I first fell in love with hushpuppies when I was pretty young. It happened by default, actually. I vividly remember a day that my sister and I were out with my mom and grandma and it was decided that we needed to stop somewhere for lunch. Instead of the typical McDonald’s, Wendy’s, Burger King, Eat n’ Park or King’s (holla, Pittsburgh!), for some reason that day we ended up at Long John Silver’s. I was pretty young, maybe early elementary school age, and I was firmly planted in my I-hate-fish stance. I was not budging, either. I have no idea what my mom ordered for me to eat that day, but I remember not eating anything fish-related, rather I stuffed my face full of these fried cornbread things called “hushpuppies”. Cue the spaghetti scene from Lady and the Tramp… I was in love.

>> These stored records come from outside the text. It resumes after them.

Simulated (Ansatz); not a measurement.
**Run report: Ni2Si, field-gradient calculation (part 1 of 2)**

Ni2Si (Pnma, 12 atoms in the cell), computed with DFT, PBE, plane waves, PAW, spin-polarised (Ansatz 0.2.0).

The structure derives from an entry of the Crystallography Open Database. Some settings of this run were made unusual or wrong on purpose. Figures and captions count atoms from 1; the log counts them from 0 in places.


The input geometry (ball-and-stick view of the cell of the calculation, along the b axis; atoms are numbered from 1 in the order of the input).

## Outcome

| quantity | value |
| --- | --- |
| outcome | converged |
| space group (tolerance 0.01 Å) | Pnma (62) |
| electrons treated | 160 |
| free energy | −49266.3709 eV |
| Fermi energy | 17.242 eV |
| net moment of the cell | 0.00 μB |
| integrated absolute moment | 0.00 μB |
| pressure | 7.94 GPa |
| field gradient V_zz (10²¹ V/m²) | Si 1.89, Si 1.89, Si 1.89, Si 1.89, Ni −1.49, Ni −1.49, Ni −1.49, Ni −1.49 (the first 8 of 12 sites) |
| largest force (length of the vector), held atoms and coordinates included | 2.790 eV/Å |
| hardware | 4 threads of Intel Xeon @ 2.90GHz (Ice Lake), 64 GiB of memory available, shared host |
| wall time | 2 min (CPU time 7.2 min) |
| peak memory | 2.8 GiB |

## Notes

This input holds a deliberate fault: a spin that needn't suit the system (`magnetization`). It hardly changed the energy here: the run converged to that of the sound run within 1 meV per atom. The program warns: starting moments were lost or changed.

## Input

I was probably in high school before I went to a Long John Silver’s again, and in my little area of the world (teetering between the northeast and midwest), hushpuppies just isn’t really a thing like it is in other areas of the country. However, since then, anytime I have traveled even remotely south and have seen hushpuppies on a menu, I just have to order them. I love those little cornbread fritter bites; how can you not?!
Once I made them at home, I couldn’t believe how insanely simple they are to make. It takes literally less than 5 minutes to mix the batter together, and then you just drop them in some oil and fry away! You could use a large pot or Dutch oven; I made mine in my 12-inch cast iron skillet easily in two batches. While you can reheat them, they are definitely best eaten soon after they are made.
I’m thrilled that I can bring my oddly vivid memory of hushpuppies full circle and make them in my own kitchen. Now if only more restaurants in Pittsburgh would offer them on their menus!
Whisk together the cornmeal, flour, baking powder, baking soda, salt and cayenne in a large bowl. Whisk in the buttermilk, eggs and onion until combined. Let the batter sit at room temperature for 10 minutes, or up to 1 hour.
Meanwhile, make the dipping sauce. In a small bowl, whisk together the sour cream, mayonnaise and Sriracha. Cover and refrigerate until ready to serve.
Heat the oil in a large Dutch oven or deep cast iron skillet over medium-high heat to 350 degrees. Drop half of batter into oil in heaping tablespoons (I used a small cookie scoop) and fry until deep golden brown, 2 to 3 minutes, turning hushpuppies halfway through cooking. Transfer to a wire rack set over a double layer of paper towels and repeat with the remaining batter. Serve immediately. The hushpuppies can be refrigerated in an airtight container for up to 2 days. Reheat in a 450-degree oven for about 10 minutes.